But as electricity now dominates energy consumption, we’ll switch language and start to talk more in terms of TWh (if 59,400 TWh seems abstract, think of it as twenty-five 40-watt light bulbs shining 24h a day all year around every human).

Indeed, BP’s review shows electricity is not only the largest element of energy consumption, but also the largest element of energy growth – electricity accounts for 43% of all global energy consumed, and 55% of new energy consumption.

And as energy retools toward electrification, demand for energy sources are shifting to the fuels that best fit electricity production.

To visualize this it’s best to use something like this Lawrence Livermore laboratory flow diagram here – this is the example of the US, but typical of world usage.

 

But let’s focus on energy use growth, not the past consumption pattern.

And here the BP Review provides some interesting data.

It usefully assigns both primary energy and electricity demand by fuel type for both 2016-2017 allowing insight into the latest changes.

Given this we can allocate the world’s energy sources to their main purpose with some simple arithmetic.

Here is the scheme we used.

It is a simplification, but a reasonable one given that the main fuels are focused on distinct end uses as the LL diagram shows.

After we assigned the growth in electricity to each fuel as per BP’s data, we placed the remainder of the growth/ decline of each fuel as follows:

• Coal – the balance was assigned to heat (where it declined)
• Oil – transport fuels allocated to transport, and the remainder to heat/other
• Gas – the remainder to assigned to heat / other (assumes gas in transport is small at the aggregate level)
• Nuclear, hydroelectric, wind/solar and other renewables were designated 100% electricity (as per BP using the substitution method).

That analysis provides the following chart:

Growth in World Energy Consumption By Fuel and End-Use, 2016-17 (TWh) – source BP

The chart confirms the world’s energy move to electrification.

Electricity grew by 55%, transport by 25% and heating 20%.

Electricity’s growth was fuelled mainly by wind, solar and coal;  transport remains dominated by oil, heating increasingly by gas.

This focus on electricity is forcing the world of energy to change: and the beneficiaries will be wind and solar, with fossil fuels having to cede ground.

Here’s why.

Electrification Favours Scalable Energy, Which Favours Wind and Solar

Although as the data show electricity generation growth was dominated last year by coal as well as wind and solar, wind and solar generation grew by 22%, whereas coal grew at 3%.

As China and India now break strategically toward solar and wind for power production, the wind and solar growth rate looks set to continue and now squeeze out coal as well as the other fuels already at the margins.

China alone installed over 50GW of generating capacity from solar in 2017, and that generation level will come on-line this year, pushing out other forms especially coal.
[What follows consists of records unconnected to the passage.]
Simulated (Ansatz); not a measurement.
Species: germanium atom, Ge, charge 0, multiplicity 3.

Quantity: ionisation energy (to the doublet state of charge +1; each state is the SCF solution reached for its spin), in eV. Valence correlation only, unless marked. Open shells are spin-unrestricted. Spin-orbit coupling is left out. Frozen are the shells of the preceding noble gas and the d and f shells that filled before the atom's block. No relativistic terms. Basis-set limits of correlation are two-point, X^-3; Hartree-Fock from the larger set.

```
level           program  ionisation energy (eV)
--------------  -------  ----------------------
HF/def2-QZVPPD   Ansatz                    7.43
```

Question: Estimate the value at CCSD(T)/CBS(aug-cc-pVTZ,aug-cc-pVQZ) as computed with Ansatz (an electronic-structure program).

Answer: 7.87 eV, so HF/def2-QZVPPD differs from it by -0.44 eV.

As wind and solar costs decline, they become a much more viable form of electricity generation. They can be added in increments to the grid, avoiding the need to invest in new thermal power plants, or keep older inefficient ones going.

And as wind and solar (and battery storage) are deployed more, their costs reduce further in a positive feed-back loop – because they are a manufactured, not extracted, form of energy.

These rapid returns to scale for a major energy source are unprecedented  – as we have discussed in detail here and here.

Fossil fuels , nuclear, hydro and biomass all depend either on complex extraction processes or equally complex project-based construction ones – neither of which exhibits learning curve benefits. Their costs therefore tend to stay flat or increase over time.

(Note – with one major exception, US shale oil and gas – proving the general rule of manufacturing style dominance).

As a result, wind and solar together already provide over 7% of global electricity generation (just behind nuclear), and over 3% of primary energy supply.

And with growth rates of about 20% pa, wind and solar will be able to supply all world electricity growth requirements by 2021 or 2022.

Using arithmetic once more this means the future for fossil fuels in electricity generation must be one of decline.

Taking each one in turn.

Coal’s Electrical Renaissance Is Over, and it’s Decline Could be Abrupt

The Review’s top-line analysis includes a chart that shows how the percentage of coal used in world power generation has barely changed in 20 years.

Cut the data another way however and a clear counter-narrative emerges.

That stasis is the combination of two massive countervailing forces: huge growth in power generation in China and India negated by massive declines in the OECD.

See below and in this excellent summary piece here.

Coal’ Percentage of Global Electricity Generation 

source: BP, Carbontracker (Kingsmill Bond)

The main problem for coal is that the positive forces of Asian consumption are now reversing as China and India embrace alternatives such as wind, solar for electricity and gas for heating.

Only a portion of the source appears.